Drift [I] (The Elements in Review) for violoncello (2017)

Duration: ca. 14-16 Minutes

Commissioned by Matthias Lorenz with kind support of Kunstraum geh8 (Dresden)

WP: Dresden, 24.11.2017 (Matthias Lorenz)

Further performances: Oldenburg 26.11.2107, Bremerhaven 27.11.2017, Berlin 6.11.2018, Prague 8.11.2018 (Czech premiere), Bremerhaven 30.6.2019, Oldenburg 1.7.2019, Dresden 4.7.2019

Publisher: Schott music


(North polar ice drift. Source: Wikimedia commons)

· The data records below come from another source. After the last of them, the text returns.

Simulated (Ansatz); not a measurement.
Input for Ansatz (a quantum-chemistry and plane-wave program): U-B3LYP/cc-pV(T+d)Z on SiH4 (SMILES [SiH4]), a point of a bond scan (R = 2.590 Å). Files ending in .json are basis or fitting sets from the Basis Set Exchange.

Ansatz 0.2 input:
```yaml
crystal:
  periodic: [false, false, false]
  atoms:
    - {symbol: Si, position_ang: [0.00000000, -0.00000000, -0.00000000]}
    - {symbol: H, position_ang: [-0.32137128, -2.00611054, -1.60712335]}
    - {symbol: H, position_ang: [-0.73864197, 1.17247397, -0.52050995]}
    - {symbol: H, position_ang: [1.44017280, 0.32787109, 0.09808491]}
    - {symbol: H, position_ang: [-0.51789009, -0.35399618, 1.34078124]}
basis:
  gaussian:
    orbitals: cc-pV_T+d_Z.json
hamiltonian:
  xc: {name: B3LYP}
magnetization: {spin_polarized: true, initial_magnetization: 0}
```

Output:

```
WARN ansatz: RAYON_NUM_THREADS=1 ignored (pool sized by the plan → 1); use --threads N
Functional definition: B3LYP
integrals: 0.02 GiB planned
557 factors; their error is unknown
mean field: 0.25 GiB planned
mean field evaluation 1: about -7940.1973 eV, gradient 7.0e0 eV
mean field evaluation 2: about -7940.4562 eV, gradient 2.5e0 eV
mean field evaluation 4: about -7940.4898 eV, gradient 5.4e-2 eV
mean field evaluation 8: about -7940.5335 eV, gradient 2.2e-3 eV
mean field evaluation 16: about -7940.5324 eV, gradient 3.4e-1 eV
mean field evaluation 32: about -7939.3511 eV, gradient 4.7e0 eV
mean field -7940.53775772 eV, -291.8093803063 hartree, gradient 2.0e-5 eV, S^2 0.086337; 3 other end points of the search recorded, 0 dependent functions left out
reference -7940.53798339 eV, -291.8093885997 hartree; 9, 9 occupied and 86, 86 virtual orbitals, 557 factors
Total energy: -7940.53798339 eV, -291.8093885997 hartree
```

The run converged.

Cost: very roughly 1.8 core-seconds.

Linguistics has adopted the concept of “drift” from oceanography – as a description of incessant language change processes, which, like the ice drift, are characterized by the fact that certain parts of a language change in a circular fashion, some remain unchanged and sometimes even ‚counter-rotating‘ drifting movements occur in a language change process.
My intensive study of language has also changed my thinking about music and compositional techniques. Drift [I] is the attempt to transfer a linguistic phenomenon to music, respectively: to a musical instrument.
The piece works mainly with very slow, sometimes almost imperceptible and often superimposed processes of change. Thus, certain aspects of the instrument – such as the distance between two pitches, the distance between the bridge and fretboard – are being repeatedly strobed very slowly. The changes that result from the combination of these processes are observed as if viewed under a microscope. As an additional peculiarity, the player must slightly detune his instrument during the performance so that he himself feels more and more like on a drifting ice floe, because the action of the left hand does less and less deliver the notated pitches.
In addition to these slow processes, there are individual “jerky” events with greater density and external action, which sometimes prove to be the trigger of long-term developments, but sometimes also remain like foreign matter that doesn’t leave any mark on the broader surroundings – such as frozen flotsam in the ice or foreign words in a language.